Students across Pakistan have been protesting against on-campus examinations
The Islamabad High Court has disposed of a petition on holding online exams filed by students of the National University of Modern Languages, Islamabad.
Two students, Ali Bin Shafaat and Sharyar Abbasi, filed the petition on January 18. They challenged the university’s decision to hold on-campus examinations for fall semester 2020-2021 for which classes were held online.
The court sent the case to the Higher Education Commission and said it can’t intervene in the matter because it relates to policy making.
In the petition, the students said the university’s management had issued dates for online examinations but then backtracked and issued a schedule for on-campus examinations.
The classes were taken online, the petitioners said, adding that it is not possible for the students to take on-campus exams as the lectures weren’t even delivered to them properly.
They said the management “refused to listen to petitioners” and their grievances fell on deaf ears. “The university did not consider the rights and demands” of the students, the petition said.
They requested the court to instruct the university to hold online exams.

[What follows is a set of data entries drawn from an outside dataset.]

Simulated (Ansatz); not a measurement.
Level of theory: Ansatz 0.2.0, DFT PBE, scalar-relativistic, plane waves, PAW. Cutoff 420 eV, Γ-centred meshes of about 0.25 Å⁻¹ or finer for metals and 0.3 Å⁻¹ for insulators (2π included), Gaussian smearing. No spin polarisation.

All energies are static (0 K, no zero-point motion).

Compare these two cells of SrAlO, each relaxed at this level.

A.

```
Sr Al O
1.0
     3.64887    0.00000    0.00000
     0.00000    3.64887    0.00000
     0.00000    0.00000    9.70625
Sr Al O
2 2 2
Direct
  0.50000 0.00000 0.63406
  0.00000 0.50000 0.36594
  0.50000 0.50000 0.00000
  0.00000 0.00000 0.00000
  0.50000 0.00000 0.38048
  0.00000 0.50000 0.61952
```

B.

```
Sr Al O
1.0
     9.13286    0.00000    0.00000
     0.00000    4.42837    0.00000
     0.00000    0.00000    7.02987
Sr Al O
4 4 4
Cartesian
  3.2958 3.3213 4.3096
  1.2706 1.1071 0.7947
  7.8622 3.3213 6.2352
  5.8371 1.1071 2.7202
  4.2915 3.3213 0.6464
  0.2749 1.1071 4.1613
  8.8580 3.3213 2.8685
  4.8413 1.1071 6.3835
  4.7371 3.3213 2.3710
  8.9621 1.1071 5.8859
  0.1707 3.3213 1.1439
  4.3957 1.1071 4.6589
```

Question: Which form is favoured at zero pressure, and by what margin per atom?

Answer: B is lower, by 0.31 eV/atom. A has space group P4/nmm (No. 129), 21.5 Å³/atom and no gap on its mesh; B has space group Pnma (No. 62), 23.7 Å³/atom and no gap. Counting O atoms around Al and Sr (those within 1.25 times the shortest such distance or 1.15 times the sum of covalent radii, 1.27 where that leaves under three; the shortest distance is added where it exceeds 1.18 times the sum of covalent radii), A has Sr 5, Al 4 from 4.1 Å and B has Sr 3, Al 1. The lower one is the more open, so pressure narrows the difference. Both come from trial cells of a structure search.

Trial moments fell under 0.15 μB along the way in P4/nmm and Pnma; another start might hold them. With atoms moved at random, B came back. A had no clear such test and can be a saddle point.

On January 18, the students of NUML took to the streets protesting against the varsity’s on-campus exams. “Throughout the fall semester we took classes online and now the university has suddenly decided to take exams on campus,” a protesting student said.
The protesters have demanded the university return their half-semester fee and the money charged for transport service and hostels.
Varsities across the country moved their final exams on campus in January after the government announced that universities will reopen from February 1.
They said that the government is already reopening universities from February 1, so they might as well just delay the exam date and take the finals in person.